ASTEROIDS, COMETS and small moons


Asteroids vary in size by an order of magnitude more orders of magnitude, than do the terrestrial planets. 

This makes them difficult to classify; Vesta and Itokawa are in most respects (size, gravity, structure) less similar to one another than Jupiter is to the Earth. 

Yet Vesta is the parent body of thousands of Itokawa-sized asteroids, so there is connection across vast scales.

Vesta, Mathilde, Eros and Itokawa shown to scale.  Figure composite by Katherine Armstrong.

Keep scrolling for more images.  Those interested in small bodies may be interested in my forthcoming textbook “Asteroids: Their Origin, Geoohysics and Exploration”, and in this review article I wrote in 2009.

A striking image of the northern limb of Phoebe, one of the icy irregular moons of Saturn, thought to be a captured comet.

Knock yourself out on other high resolution NASA Cassini imagery of Phoebe and other novel satellites here.

In a dozen or so labs around the world, bits and chips of Wild 2’s outgassed dust grains are being studied with excruciating precision for clues to the origin of solar systems.  NASA’s Stardust mission, led by Donald Brownlee of the University of Washington, gave us the astonishing result that the ice-rich bodies of the outer solar system contain highly refractory materials that must have originated in the fires of the inner solar system.  The coma in this image is greatly contrast-enhanced to reveal the outgassing; the actual comet is black as coal

Here’s a Hubble Space Telescope view of asteroid Vesta, a ~500 km diameter differentiated body.  It is a tiny terrestrial planet with a rocky mantle over an iron core, and the second largest asteroid after Ceres.  An impact caused it to lose a big portion of its southern hemisphere -- not too different from what happened to Mars. NASA’s Dawn mission, led by Christopher Russell of UCLA, will arrive in a few short years to tell us all about it, and I think it is going to be one of the most fascinating space missions ever.

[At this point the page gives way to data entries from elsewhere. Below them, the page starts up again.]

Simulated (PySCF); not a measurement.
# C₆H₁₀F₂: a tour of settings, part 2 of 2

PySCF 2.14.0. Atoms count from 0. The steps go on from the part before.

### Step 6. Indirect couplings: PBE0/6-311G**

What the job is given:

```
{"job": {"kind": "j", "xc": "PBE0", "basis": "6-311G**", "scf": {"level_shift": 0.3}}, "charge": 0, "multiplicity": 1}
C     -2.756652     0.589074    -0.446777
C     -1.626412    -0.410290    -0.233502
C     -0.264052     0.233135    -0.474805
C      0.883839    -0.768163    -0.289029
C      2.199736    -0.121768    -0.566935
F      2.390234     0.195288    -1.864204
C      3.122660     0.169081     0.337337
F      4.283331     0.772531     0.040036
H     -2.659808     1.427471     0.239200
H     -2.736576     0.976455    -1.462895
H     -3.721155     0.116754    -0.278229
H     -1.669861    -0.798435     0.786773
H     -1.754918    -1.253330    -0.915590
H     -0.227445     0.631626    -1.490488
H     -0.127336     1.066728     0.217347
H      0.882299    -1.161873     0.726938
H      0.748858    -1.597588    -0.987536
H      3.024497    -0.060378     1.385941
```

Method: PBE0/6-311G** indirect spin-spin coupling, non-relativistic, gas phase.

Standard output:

And now for something completely different.  Here is Ida (seen by NASA’s Galileo spacecraft en route to Jupiter) and its moon Dactyl (inset) -- the first confirmed asteroid satellite system.  Just look at that tiny thing. We now know that binaries are common.

Here is asteroid Phobos in a Viking Orbiter image.  Not an asteroid, you say? True enough -- it is a small satellite of Mars, the size of Mt. Shasta (about 20 km diameter), with a density of around 1.9 g/cm3 consistent with a rubble pile structure. 

Mars is close to the asteroid Main Belt, and binaries are common -- this makes it likely that Mars captured Phobos within the past ~0.1-1 Ga in a dynamical exchange with a binary system, in the Manner that Triton was captured around Neptune according to the 2005 model by Craig Agnor and Doug Hamilton.

Kaboom!  Actually, in space nobody can hear you go kaboom. On July 4, 2005 NASA perfected the art of crashing spacecraft into small bodies -- no small trick hitting something this small, this far away, this fast!  It’s like hitting a bullet, with another bullet, while riding a speeding train.

Shown is comet Tempel 1 moments after a ~350 kg copper projectile struck it at 10 km/s, imaged by the flyby spacecraft. A daring mission proposed and led by Michael A’Hearn of the University of Maryland, Deep Impact was the first active experiment on a minor body.

Speaking of comets going kaboom, here is an artist’s rendering (Don Davis) showing the fragments of comet Shoemaker-Levy 9 impacting Jupiter in July 1994.  The comet split apart 2 years earlier, in a tidal disruption event that inspired the hit-and-run idea for giant impacts.

I watched the impacts in front of Jeff Moore’s house in suburban Mountain View, through an 8” Newtonian telescope. Amidst street lamps and all that we gave it a try.  It was awe-inspiring to see the new blemishes on the surface of Jupiter rotate into view!

NASA’s only mission to a near-Earth object launched almost 13 years ago.  It’s time for another!  The Near Earth Asteroid Rendezvous mission first flew by the large (53 km) and seriously underdense (1.3 g/cm3) asteorid Mathilde -- a charcoal colored cosmic puff-ball, and the only C-type asteroid observed up close to date.

Above is Eros, the largest of the Amor asteorids, whose craters are all named for famous lovers!  It was the main event for the NEAR mission; check it out!